The job of a security officer can be rather low-key. If your shift consists of making night rounds at an unpopulated facility, you may go weeks without ever running into another person on your job, much less get involved in a confrontation.
Even security work at heavily trafficked areas can be rather peaceful – manning the front desk at the Yale Law School is unlikely to get you into a scrape with drunken louts or hormonal teenagers.
Mall security, on the other hand, is a job replete with such pleasures. While a mall isn’t as volatile as, say, a bar or night club, it can still be difficult to manage – a huge area with heavy foot traffic, family squabbles, shoplifting incidents; to all this, add the fact that in many towns, the local mall is a favorite hangout for teenagers – whose idea of “fun” has a massive overlap with an adult’s definition of “mayhem” – and being a mall cop suddenly seems like a job that demands non-trivial skills in people management.

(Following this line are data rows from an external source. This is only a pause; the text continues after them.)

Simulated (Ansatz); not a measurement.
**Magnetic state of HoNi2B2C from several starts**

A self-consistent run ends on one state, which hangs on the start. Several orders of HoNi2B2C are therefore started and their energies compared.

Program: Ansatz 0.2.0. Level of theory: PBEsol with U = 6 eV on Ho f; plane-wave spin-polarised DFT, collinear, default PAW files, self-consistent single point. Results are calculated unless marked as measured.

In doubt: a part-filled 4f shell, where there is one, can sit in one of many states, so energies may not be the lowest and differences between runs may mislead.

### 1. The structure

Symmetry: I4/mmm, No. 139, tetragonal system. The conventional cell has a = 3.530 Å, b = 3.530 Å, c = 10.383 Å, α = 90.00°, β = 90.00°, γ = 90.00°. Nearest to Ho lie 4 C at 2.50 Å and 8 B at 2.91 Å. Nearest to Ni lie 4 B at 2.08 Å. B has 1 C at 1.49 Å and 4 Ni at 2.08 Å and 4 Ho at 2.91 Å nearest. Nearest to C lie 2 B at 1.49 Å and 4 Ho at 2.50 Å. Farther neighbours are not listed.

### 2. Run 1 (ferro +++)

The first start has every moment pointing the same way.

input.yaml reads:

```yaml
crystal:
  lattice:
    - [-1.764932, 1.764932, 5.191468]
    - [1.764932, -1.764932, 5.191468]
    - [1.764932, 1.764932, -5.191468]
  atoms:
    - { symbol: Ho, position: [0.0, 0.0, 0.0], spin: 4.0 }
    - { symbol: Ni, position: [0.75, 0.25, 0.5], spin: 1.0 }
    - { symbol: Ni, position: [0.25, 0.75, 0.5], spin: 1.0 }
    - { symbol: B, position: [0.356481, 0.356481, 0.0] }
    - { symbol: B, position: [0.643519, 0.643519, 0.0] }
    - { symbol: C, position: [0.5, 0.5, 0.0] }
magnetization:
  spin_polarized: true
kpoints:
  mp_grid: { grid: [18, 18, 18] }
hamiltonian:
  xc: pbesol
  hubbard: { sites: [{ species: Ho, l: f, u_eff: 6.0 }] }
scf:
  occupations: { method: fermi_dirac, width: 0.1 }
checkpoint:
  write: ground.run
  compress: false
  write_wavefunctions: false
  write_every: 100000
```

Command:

An effective mall security officer is someone who is able to oversee a large number of people, detect problems, manage aggressive individuals, take charge in health emergencies and respond to petty crime, and do all this while avoiding the use of excessive force and minimizing the potential for ugly incidents that may cause negative publicity for the mall and its resident businesses.
In locations with higher crime or poverty, mall security routinely have to deal with drug pushers or users, and check restrooms for people attempting to inhabit them.
In addition, with increasing public concern over terrorism over the past decade, mall security are also the first line of response to suspicious activities and items such as abandoned bags or suitcases.
You wouldn’t know this from popular culture, where “mall cop” is a term that’s frequently used in a way that suggests dismissal or even derision. Mediocre comedies portray the mall officer as a hapless schlub who couldn’t cut it as a police officer. The dismissive attitude even filters down to public figures, some of whom have used the term as a slur. For example, New York mayoral candidate Joe Lhota, when criticizing Port Authority police, referred to them as “nothing more than mall cops.”
In a more recent case, rapper Jay Z made an angry reference to the notorious Florida vigilante George Zimmerman after the latter’s acquittal, calling him “a novice” and an “[expletive] mall cop.”
The plight of the mall security officer is put in stark relief by the case of Atlanta’s Darien Long, famous on the Internet as the “Kick A** Mall Cop.” Long was the property manager of the Atlanta Metro Mall and an individual who took his job extremely seriously. To work, he packed handcuffs, mace, a Taser, a bulletproof vest, and the device that made him famous – a GoPro camera that recorded everything he did.
Long would record encounters with unruly mall visitors and post them on his YouTube channel; some of the videos show him Tasering people. The most famous clip shows him confronting a mother and her young children; he gets into an altercation with the woman, which soon turns into a shoving match; after blows start landing, he
While these encounters turned Long into the darling of justice-craving commenters on YouTube and the popular forum Reddit (the latter even held a fundraiser to buy him better equipment, which netted over $18,000), many others criticize his approach as needlessly aggressive and accuse him of being motivated less by security and more by the pleasure of a power trip.
The incidents didn’t just make Long famous online, but also landed him in trouble. In March of 2013, he was fired from his position. In an interview, he cited a somewhat convoluted chain of events as the reason for this: his antics drew attention to the mall from Atlanta police, which conducted an unusually high number of raids to root out counterfeit goods from resident businesses; two of the shops closed as a result, and the loss of business convinced mall authorities that Long’s tenure there was a liability.
The displeasure of Atlanta police with his actions didn’t stop there: Long was arrested and charged with battery for two incidents of tackling and Taser use; police officers testified against him in the case.
The experience of Darien Long is just one example of the fine line that mall security needs to tread, to be firm without being aggressive and tough without being violent. Furthermore, security officers need to do this without the power of arrest or the protection of laws that shield police officers from liability in many cases.
One hopes that at the very least, popular culture will become more aware of the difficult job mall cops perform and give them a bit more credit for it.